The government’s plans for new salary thresholds for immigrants will pose a “real challenge in social care”, according to councillors in Richmond.

Finance lead, councillor Robin Brown, said while the council and its contractors pay the London Living Wage, this will still not be enough for many care workers to meet the government’s new £26,500 threshold for EU and non-EU immigrants under the new system it plans to introduce next year. 

“The government seems to be, as ever, closing its eyes to this problem,” he said at last week’s finance committee [February 20].

“It doesn’t sound like they are planning to put extra money into this sector that is going to be needed if we’re suddenly going to be needing to pay people a lot more to attract people in,” he said.

“The whole idea of even providing social care to councils becomes unviable for a lot of these businesses. So something’s going to have to give, and we’re not quite sure how they’re going to fix it.”

Care workers can earn as little as £16,000, according to the National Association of Care and Support Workers (NACAS).

The comments came during a debate to raise council tax in Richmond.

It is expected to go up by 3.8 per cent overall this year, including a two per cent adult social care precept to help fund services in the borough, subject to approval by Full Council on March 3.

Cllr Brown said any increase in council tax is “unwelcome” but there is little alternative due to the lack of government funding.

Earlier in the meeting he said the government’s £700 million funding boost for high needs pupils this year was needed, but the extra £2.2 million for Richmond was not enough.

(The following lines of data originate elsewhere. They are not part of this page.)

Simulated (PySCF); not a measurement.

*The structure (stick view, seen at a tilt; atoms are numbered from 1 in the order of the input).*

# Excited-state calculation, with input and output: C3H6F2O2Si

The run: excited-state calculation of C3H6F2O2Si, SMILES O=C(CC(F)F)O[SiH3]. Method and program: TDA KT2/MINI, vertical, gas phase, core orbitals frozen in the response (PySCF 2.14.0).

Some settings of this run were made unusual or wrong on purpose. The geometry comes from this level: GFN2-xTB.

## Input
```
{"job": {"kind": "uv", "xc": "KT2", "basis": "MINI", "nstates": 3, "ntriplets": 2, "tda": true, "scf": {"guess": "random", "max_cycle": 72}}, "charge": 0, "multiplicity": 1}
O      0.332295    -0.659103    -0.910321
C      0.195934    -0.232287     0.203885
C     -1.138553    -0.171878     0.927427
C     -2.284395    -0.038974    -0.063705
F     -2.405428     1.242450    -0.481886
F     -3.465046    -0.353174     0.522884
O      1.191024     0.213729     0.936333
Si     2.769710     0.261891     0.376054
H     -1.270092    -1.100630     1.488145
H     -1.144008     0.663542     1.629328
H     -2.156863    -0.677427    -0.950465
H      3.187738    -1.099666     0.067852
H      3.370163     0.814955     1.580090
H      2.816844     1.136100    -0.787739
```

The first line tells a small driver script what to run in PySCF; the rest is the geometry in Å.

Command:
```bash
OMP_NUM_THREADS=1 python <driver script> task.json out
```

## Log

The finance report explained this is £4.4 million less than the estimated funding of special needs students in the borough, and will not help with the council’s cumulative deficit of nearly £15 million in this area.

Owners of band D properties in the borough are expected to pay £1,871.64 in council tax for 2020/2021.

This includes a 1.80 per cent increase in council tax, plus 2 per cent for the social care precept, and includes the Greater London Authorities precept which has increased by 3.61 per cent this year.